Benjamin Netanyahu
Benjamin NetanyahuYonatan Sindel/Flash90

A new poll conducted by Menachem Lazar of Panels Politics for Maariv showed that were elections to be held today, the result would be another dead end, with each bloc gaining just 60 seats, and neither winning a majority.

The Likud, led by former Prime Minister Benjamin Netanyahu, would rise from its current 30 seats to 37 Knesset seats, and the Religious Zionist party would rise from six seats to nine.

Sephardic-haredi Shas, meanwhile would lose two seats, declining from its current nine to just seven. Ashkenazic-haredi United Torah Judaism would maintain is current seven seats. Together, the four Jewish parties in the opposition, considered to be the "right-religious" bloc, would gain 60 seats.

The current coalition, however, would receive just 54 seats: Yesh Atid, headed by Foreign Minister Yair Lapid, would gain one Knesset seat, rising to 18 seats, at the expense of Blue and White, which would drop from eight seats to seven. Yamina, headed by Prime Minister Naftali Bennett, and Yisrael Beytenu, headed by Finance Minister Avigdor Liberman, would both drop from seven seats to five.

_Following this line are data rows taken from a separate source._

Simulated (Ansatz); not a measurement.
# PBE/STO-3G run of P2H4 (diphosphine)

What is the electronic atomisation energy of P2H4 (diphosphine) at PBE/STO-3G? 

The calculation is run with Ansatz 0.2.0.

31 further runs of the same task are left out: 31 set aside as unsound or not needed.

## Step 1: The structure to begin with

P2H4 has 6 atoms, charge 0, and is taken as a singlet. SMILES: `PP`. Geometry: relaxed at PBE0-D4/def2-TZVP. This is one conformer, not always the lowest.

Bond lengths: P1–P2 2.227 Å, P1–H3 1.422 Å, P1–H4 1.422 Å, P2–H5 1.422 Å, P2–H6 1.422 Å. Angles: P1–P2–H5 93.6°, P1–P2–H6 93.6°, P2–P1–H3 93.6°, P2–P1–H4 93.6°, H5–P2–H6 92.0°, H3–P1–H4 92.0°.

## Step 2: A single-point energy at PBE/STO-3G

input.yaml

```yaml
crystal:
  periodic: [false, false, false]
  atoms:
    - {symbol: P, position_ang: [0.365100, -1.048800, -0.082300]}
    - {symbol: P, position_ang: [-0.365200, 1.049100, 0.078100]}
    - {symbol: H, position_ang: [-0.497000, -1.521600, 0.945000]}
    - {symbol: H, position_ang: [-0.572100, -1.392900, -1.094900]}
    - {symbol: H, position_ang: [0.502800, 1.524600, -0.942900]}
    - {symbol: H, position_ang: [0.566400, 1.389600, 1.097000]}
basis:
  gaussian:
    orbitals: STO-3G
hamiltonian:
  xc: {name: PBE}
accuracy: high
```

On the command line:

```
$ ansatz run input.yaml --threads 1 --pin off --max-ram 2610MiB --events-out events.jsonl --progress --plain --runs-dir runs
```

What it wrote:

Labor would lose one Knesset seat, declining from seven seats to six, while Meretz would drop from six Knesset seats to five. New Hope, which currently has six seats, would win just four, barely passing the electoral threshold.

At the same time, the Joint Arab List, with six Knesset seats, and the United Arab List (Ra'am), which has four Knesset seats, would retain their current numbers.